Dr. Michael Smith received his Ph.D. in History from Glasgow Caledonian University. He is a professional archival historian and Freelance Researcher in Scottish cultural history.
2015 0-7734-3521-2 Death is one of the few constants of human experience. It is a fact of life that binds humanity. Despite its familiarity, the rituals, customs, and attitudes relating to it are ever-changing, always reflecting the hopes, fears, and ambitions of living society. This book considers how death practices were transformed during the nineteenth century. Using Edinburgh as a backdrop, it covers a range of issues relating to death, from changing expectations at the graveside to changing attitudes toward the afterlife. The nineteenth century was a formative period. Here, we witness the foundations being laid for many of the features that we take for granted in the early twenty-first century.
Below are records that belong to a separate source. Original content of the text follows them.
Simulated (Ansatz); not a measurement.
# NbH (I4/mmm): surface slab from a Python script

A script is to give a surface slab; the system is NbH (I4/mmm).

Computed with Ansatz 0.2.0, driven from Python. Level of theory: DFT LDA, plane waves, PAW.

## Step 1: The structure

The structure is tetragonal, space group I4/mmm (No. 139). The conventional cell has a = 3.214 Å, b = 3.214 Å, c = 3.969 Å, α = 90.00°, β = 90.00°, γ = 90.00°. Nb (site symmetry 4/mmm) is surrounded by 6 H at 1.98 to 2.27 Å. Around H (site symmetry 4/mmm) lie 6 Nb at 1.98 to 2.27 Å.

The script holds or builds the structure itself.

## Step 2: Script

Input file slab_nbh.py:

A rapidly changing society saw death become a statistical issue, a public health issue, an event where professional practitioners become increasingly important in terms of how the vent was handled. Yet institutional change would be only one of a number of dynamic forces that were shaping the manner in which people met their end. An increasingly capitalist economy meant that death would become big business. This in turn would transform how the funeral and the expression of grief, would be performed. But it is never a one-way process, and change does not always filter down from an institutional level. Any change in death culture reflects a number of processes, some of which are obvious, and some given the private nature of loss, which are ultimately inscrutable.